Traveling Saharan dust can make for beautiful sunsets and help fertilize the Amazon rainforest. But these tiny particles (no larger than 1/10th the width of a human hair) may also have an impact on global climate and weather patterns.
Dust and other airborne particles (aerosols) from wildfires, cement production, and fossil fuel combustion affect the brightness and thickness of clouds and precipitation. In high concentrations near the planet’s surface they are components of pollution, reducing visibility and endangering the health of the people who breathe them in.
This outsize impact gives scientists a lot of reasons to study dust. They particularly want to know why it stays in the air long enough to travel around the globe instead of settling back to the ground near where it was produced.

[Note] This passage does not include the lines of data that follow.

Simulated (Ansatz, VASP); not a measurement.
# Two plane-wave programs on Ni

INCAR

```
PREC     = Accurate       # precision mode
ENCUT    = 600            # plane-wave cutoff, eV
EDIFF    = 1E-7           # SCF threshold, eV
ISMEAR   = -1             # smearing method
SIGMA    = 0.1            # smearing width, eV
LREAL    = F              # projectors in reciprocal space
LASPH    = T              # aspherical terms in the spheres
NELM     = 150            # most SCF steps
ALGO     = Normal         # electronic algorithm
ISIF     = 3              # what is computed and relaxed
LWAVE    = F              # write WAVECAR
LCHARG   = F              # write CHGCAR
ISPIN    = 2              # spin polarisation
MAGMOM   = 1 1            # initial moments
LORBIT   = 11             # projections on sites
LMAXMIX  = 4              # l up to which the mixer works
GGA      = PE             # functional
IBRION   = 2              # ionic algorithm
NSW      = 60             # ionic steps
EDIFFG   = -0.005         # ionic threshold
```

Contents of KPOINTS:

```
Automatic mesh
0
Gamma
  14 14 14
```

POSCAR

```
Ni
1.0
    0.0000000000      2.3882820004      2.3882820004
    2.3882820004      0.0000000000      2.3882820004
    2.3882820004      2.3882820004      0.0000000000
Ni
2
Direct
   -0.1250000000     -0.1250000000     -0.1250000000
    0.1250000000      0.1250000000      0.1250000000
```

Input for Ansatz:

Scientists in Greece are well-positioned for this research because they are comparatively close to the Sahara and can accurately measure dust particles with ground-based instruments.
“Just a few weeks ago, we had so much dust that it seemed like there was heavy cloud cover,” says Alexandra Tsekeri, a researcher working on the team of Vassilis Amiridis at the National Observatory of Athens. “But it was clear sky obscured by dust.”
Collecting information about dust
“Dust is very interesting,” says Tsekeri. “It’s the most complicated aerosol particle because of its irregular shape and large size. Due to these characteristics, there remain a lot of unsolved issues for dust remote sensing.”
Remote sensing is the science of obtaining information about objects from a distance by detecting the light scattered from those objects. This often means collecting data from satellites or aircraft using radar or lidar. But ground-based instruments can also be used for close-range characterization and for monitoring atmospheric phenomenon such as dust.
One of the aspects of dust that Amiridis’s team is investigating is alignment. They hypothesize that dust transports at longer distances than expected because electrical fields in the dust counteract gravitational settling. Due to those electrical fields, the dust then becomes aligned, or oriented in a particular manner.
To test their hypothesis, the team has organized dedicated experimental campaigns in Cape Verde (summer 2020) and at the PANGEA observation station on the island of Antikythera in the eastern Mediterranean. The island’s low elevation and proximity to diverse dust sources make it ideal for dust monitoring. These efforts receive support from the European Research Council and the European Space Agency.
For monitoring the dust orientation the team has collaborated with Volker Freudenthaler of LMU and Raymetrics lidar company. They have designed and constructed a new ground-based polarization lidar that specifically targets the alignment of dust particles in the atmosphere, by measuring different polarization states of the backscattered light.
“The aligned dust particles have very characteristic polarization properties in the backscatter, compared to randomly-oriented dust particles,” says Tsekeri. “Thus, by targeting these properties with our new polarization lidar we expect to measure clear indications of dust alignment in the atmosphere.”
From tiny to giant dust particles
“My research has to do with how we monitor dust more effectively,” says Tsekeri. “Right now, we have data from ground-based instruments and satellites that we aren’t able to interpret correctly because we do not have realistic models for dust in terms of size and shape.”
This is due to the extensive computing power required to calculate the backscatter of dust particles. Tsekeri and her colleagues have been granted high-performance computing (HPC) resources from PRACE (Partnership for Advanced Computing in Europe) and currently run simulation models on MareNostrum at Barcelona Supercomputing Center and ARIS, the Greek national supercomputer.
“There is a lot to be done in dust remote sensing research that hasn’t been done because of the computational resources needed,” says Tsekeri. “That’s why we need the HPC.”
She continues, “It’s very important to have the whole big picture of what is going on globally with dust because it’s an atmospheric agent that transports nutrients and affects cloud and affects the climate by reflecting or absorbing incoming solar radiation.”
If the team is able to successfully model dust behavior on a large scale, it will be useful not just for climate modeling here on earth but has potential applications for atmospheric dust research on Mars, the Moon, and asteroids.